In the end, as has been seen, the question is to be decided according to whether the determination complies with the contract. And if it does not, the parties are entitled to say that what purports to be the determination of the Reconciliation Amount for the purposes of the contract is without effect. In that event, VENCorp would be bound to prepare a determination which did comply with the contract - not an amended determination, but the determination which VENCorp was from the outset bound to prepare – and thereafter the parties would be bound by the contract to comply with it on that basis. Other things being equal, amounts previously paid under the invalid determination would be recoverable as moneys had and received.
It was further contended for the respondent that to allow that an error in the ascertainment of the volume of Gas is sufficient to open the determination of the Reconciliation Amount to review would have the effect of depriving clause 8.5(b) of any efficacy.
I reject that contention too. Clauses like clause 8.5 of the DTA emphasise that it is the intention of the parties that an error or mistake in the making of a determination is not to be reviewed unless the result of the error is that the determination does not accord with the contract.[16] Clause 8.5 of the DTA thus emphasises that the elements of a determination of the Reconciliation Amount which involve discretion, opinion and judgment are beyond the scope of review.[17] It does not deprive clause 8.5 of that function to hold that an error in the ascertainment of a fact on which the determination is required to be based may result in a determination which is not in accordance with the contract and which, therefore, is subject to review.
[16]Cf. WMC Resources Ltd v. Leighton Contractors Pty Ltd at [41] per Ipp, J.A.
[17]Except in cases of fraud, caprice or lack of impartiality and the like.
Finally, I should say that I am strengthened in the view that error in the ascertainment of the volume of Gas is subject to review by the recognition that the
DTA and the Connection Deed are pre-eminently commercial agreements. Their terms must therefore be construed against the matrix of facts which underpins those arrangements and as the court would suppose that honest businessmen would understand the words they have actually used with reference to their subject-matter and the surrounding circumstances.[18]

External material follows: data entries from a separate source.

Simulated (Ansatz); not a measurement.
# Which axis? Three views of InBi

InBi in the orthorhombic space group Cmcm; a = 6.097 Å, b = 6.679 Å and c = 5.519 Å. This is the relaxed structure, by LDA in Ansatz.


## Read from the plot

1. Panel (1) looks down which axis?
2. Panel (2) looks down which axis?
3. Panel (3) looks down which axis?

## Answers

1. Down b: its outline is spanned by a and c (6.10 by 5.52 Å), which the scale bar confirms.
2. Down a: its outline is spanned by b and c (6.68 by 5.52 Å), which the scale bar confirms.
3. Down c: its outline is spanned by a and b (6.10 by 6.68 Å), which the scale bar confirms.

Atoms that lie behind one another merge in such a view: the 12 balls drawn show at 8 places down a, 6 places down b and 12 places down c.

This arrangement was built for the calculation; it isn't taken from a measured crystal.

[18]Cohen & Co. v. Ockerby & Co. Ltd (1917) 24 C.L.R. 288 at 300; Di Dio Nominees Pty Ltd v. Brian Mark Real Estate Pty Ltd [1992] 2 V.R. 732 at 742.
Views may differ about the premium which the Participants are likely to have put on certainty and the consequent extent to which they may have been prepared to forgo rights of review in order to achieve certainty. I would allow that the terms of the DTA show that the parties wanted a prompt determination of the Reconciliation Amount without delays, complexities and the expense of disputes and court proceedings. That explains why the parties agreed to exclude from review so much of the determination as may involve discretion, judgment or opinion. But I am unable to accept that honest businessmen would mean to bind the parties to the DTA by a determination of Reconciliation Amount based upon an error as to volume of Gas extracted from the system, with consequences amounting possibly to millions of dollars, in circumstances which they had agreed should lead to the correction of Trade Imbalances as a matter of course. In my view honest businessmen would surely say that such a determination was not in accordance with their agreement.
Conclusion
I would allow the appeal.
BONGIORNO, A.J.A.:
I agree with the reasons for judgment of Nettle, J.A.